Tuesday, May 11, 2010

Hiker Heaven

Hi everyone, I'm writing to you today from outside Agua Dulce, CA, at a place called, appropriately enough, Hiker Heaven. This is a legendary rest spot at the home of two trail angels named the Saufleys, and it certainly lives up to its title. They have a guest house set up behind their home in a double-wide trailer, bins and bins of clean, town-worthy clothes, hiker boxes full of gear left by previous guests to rifle through, t.v., internet, movies, rides to town... and Donna even does the laundry FOR YOU!! Holy crap. Hiker Heaven indeed.

This awsome trail magic couldn't have come at a better time either. While the trip from Wrightwood to here was a relatively short couple of days, it has felt like much longer. After getting a ride back to the trail with Ray, the PCT climbs up the north face of Mount Baden Powell, a 4 mile, 3000 foot climb on a good day. Due to the late snows and the direction of the slope, the trail quickly becomes lost and one has to hoof it straight up the mountain, no switchbacks, kicking steps into the snow every foot of the way. The effort is woth it however, affording 360 degree views down to the Mojave on one side, and off through more snowy canyons on the other. With jellied legs, one has to follow the trail as it steeply ascends and descends along a knife-edged ridge ultimately leading down to Islip Saddle, where another wildfire last year damaged the trail and forced a reroute around 50 miles of trail or so. Ouch.

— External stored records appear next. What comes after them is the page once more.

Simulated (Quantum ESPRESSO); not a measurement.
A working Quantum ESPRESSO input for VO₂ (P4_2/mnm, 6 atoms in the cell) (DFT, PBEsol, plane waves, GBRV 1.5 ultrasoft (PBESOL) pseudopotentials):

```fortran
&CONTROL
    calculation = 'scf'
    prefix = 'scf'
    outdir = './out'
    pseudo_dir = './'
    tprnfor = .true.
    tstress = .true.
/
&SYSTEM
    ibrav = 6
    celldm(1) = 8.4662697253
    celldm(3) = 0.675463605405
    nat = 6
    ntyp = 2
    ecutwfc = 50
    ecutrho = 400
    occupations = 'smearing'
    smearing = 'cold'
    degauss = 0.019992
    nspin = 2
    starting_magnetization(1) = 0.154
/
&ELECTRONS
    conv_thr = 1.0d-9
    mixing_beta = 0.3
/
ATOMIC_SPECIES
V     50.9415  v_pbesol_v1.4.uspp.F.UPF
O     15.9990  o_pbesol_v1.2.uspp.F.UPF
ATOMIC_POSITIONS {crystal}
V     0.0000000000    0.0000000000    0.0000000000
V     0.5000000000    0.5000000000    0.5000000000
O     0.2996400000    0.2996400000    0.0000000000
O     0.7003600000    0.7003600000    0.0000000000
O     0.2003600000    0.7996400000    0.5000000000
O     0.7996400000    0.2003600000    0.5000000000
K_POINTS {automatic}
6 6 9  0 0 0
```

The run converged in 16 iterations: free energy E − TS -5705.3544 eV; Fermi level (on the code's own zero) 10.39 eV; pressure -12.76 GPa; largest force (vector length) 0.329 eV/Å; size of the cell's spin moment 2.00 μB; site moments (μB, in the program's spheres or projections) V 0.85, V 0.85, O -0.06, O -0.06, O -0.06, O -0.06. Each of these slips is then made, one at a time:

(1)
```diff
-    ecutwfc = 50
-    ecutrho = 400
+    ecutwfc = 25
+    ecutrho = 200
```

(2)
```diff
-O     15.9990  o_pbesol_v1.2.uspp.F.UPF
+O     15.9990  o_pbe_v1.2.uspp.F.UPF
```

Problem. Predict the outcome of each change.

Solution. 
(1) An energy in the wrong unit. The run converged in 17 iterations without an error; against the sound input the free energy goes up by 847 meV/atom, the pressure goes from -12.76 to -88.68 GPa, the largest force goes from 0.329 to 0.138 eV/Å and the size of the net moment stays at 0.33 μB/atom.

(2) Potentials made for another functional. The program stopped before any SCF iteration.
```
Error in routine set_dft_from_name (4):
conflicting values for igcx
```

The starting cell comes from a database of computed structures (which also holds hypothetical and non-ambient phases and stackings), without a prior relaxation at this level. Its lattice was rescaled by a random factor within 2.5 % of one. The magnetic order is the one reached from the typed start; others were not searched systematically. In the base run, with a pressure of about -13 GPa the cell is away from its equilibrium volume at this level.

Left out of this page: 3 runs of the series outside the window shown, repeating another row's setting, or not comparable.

The detour starts innocently enough, winding down South Fork Canyon, a gorge where the trail tread does its best to narrowly cling to the crumbling walls. Not the type of place to be is an earthquake, though it would make a good movie location for a western. At the bottom is a car-accessible campground, which to a thru-hiker necessarily needs to be approached with dread and caution, along with a sprinkling of hope. We're like bears; car campgrounds are disgusting, noisy ugly, littered places, often full of the dregs of humanity out for a drunken weekend (god knows this one was), but it also affords the opportunity to yogi some free food/ beer from the locals. Unfortunately this campground had all of the former, none of the latter. Groups of bongo playing hippies poorly playing Sublime covers. Parents doing donuts in the dusty parking lot with their children hanging on to the roof of their pickups, honking all the while. Underaged girls drinking till 4 a.m., shouting cheerleading chants while being implored by men twice their age to "show 'em their tits". Yeah. It was that bad. It makes you wonder at what stage of psychological development these people must be stuck, that they can not imagine a world of 'others' outside their tiny group of friends. Really? Screaming (seriously screaming) at 4 a.m.? Please.
To look around at the beautiful setting, at the bottoms of a gorge carved out of the solid rock by millenia of rushing water, and realize that it meant nothing to these people was truly frightening. I like to think that the average city dweller or suburbanite tries to get out into the woods in order to enjoy the quiet and solitude, to marvel at the things it has to offer that the world built by human hands cannot. And yet these people (I shudder to put myself in the same species as they, but thats taxonomy for you), were doing exactly the opposite; the only reason they were there was to escape the mores and laws of society that would have had them imprisoned or shunned for that kind of behavior. Scary.

But anyway. Leaving behind that nightmarish place, the trail went to Devil's Punchbowl, a geological formation of carved sandstone rocks and creeks. Unfortunately, things go down from here. 30-40 miles of blister inducing, foot pounding, mind numbing road walking through desert, surrounded by Joshua trees and scrub bushes, was only bearable thanks to a book (Charles Kuralt's On the Road, very worthywhile considering the circumstances). Walking while reading, with traffic whizzing by at 70 mph, is not the best way to spend a few days, trust me. Getting back on the trail was the best feeling I've had in awhile, particularly for my feet. Luckily the trail is pretty amazing coming into Agua Dulce where it passes Vasquez Rocks, another sandstone outcropping, along with a number of ranches and horse farms. The towns along the trail really do have the old west feel about them, including places to park your horse at the grocery store. Crazy.

That being said, it is nice to finally be back on the real trail again, with hopefully no more detours to tangle with between here and Canada. I'm planning on staying here for 2 nights, then possibly looking for some trail maintinence crews to work with for awhile later on to kill some time (don't hold me to my word though). Crossing the Mojave Desert is next, then on to the high mountains after! 450 miles down, many more to go.

1 comment:

Dave Sailer said...

Hi. Thanks for the campground description. Luckily for me, I've never had it as bad as that, but I still feel totally like an alien just passing through. Or is it the other way around? Anyway, I know the feeling.